Captivating, woolly versions of graffiti for the Fair’s anniversary celebrations
In the hands of textile artist Niina Mantsinen, rough, masculine and slightly anarchistic street art turns into soft, tempting and fascinating traditional craft art. Mantsinen graces the world with unique graffiti wall rugs: the North Karelian artist combines traditional craft techniques with rough street culture to her liking.
The Finnish Craft & Design Fair, which celebrates its 25th anniversary this year, both respects tradition and renews constantly. The visuals that fit the theme of the anniversary celebrations have been designed with Niina Mantsinen. The colours of the graffiti wall rug, designed and implemented by the textile artist and a graffiti painter together, are based on the colours of the Fair’s logo. The rug also visualises the Fair’s theme – a celebration of skill.
– I hope the visuals of the Fair and the graffiti rug inspire visitors to try new things with an open mind: combining different things or techniques and learning more about anything. I also encourage everyone to deviate from the instructions and norms!
A rug does not allow for the impulsiveness of graffiti
Mantsinen finds that combining urban street culture with traditional wall rugs is a natural way of making art.
– I got into street art and graffiti in 2004 through the ‘Let me love’ phenomenon. This combination merges two subjects that are important to me. Both wall rugs and street art have long, wonderful traditions.

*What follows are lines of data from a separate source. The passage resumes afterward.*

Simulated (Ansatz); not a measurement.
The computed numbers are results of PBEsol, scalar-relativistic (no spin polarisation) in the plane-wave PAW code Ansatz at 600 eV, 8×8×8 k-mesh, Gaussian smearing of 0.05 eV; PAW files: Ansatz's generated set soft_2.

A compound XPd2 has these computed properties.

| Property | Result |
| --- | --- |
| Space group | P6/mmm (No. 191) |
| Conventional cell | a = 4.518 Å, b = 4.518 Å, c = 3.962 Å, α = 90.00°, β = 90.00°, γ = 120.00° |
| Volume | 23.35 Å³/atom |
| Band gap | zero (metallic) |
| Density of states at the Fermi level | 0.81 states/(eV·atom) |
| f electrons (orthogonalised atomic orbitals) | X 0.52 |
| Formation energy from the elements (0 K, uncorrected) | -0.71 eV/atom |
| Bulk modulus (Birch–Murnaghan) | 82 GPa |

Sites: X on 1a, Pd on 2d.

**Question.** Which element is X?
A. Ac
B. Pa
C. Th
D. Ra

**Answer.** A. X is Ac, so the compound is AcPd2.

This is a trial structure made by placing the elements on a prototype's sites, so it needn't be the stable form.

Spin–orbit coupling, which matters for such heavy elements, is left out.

The softness of the rugs comes from wool yarn, which Mantsinen sometimes mixes with other materials, such as linen, hemp or cotton yarn. Graffiti art involves speed and impulsivity, but rug graffiti requires deep concentration. Graffiti turn into rugs with tufting, a technique in which wool yarn is threaded, stitch by stitch, with a pen-like tufting tool or electric pneumatic ‘tufting gun’ into a base cloth stretched on a large frame.
Mantsinen actively follows the graffiti culture and bases her rugs on graffiti from artists whose style pleases her.
–I always ask the artist for permission before I start creating a rug, so each rug is made as a collaboration.
The theme of this year’s Craft & Design fair focuses on skill and skilfulness – not forgetting the craftspeople behind the skills. Project Manager Jasmin Saadetdin-Rikkinen states that the Fair, or even the Finnish craft industry as a whole, would not exist without skilled entrepreneurs.
–Equally important are visitors and craft enthusiasts who want to buy unique, carefully prepared products and raw materials.
Mantsinen, who graduated from Savonlinna’s arts-specialised upper secondary school, obtained a Textile Designer degree from Karelia University of Applied Sciences and has been making her living as an artist since 2012, appreciates the theme of the Fair’s anniversary.
–I believe creativity and skill are the most important themes, and it’s great to be a part of the visual design of the Fair and the celebration of its 25th anniversary.
You can admire Mantsinen’s graffiti wall rugs in her exhibition at the Finnish Craft & Design Fair 13–15 November 2020.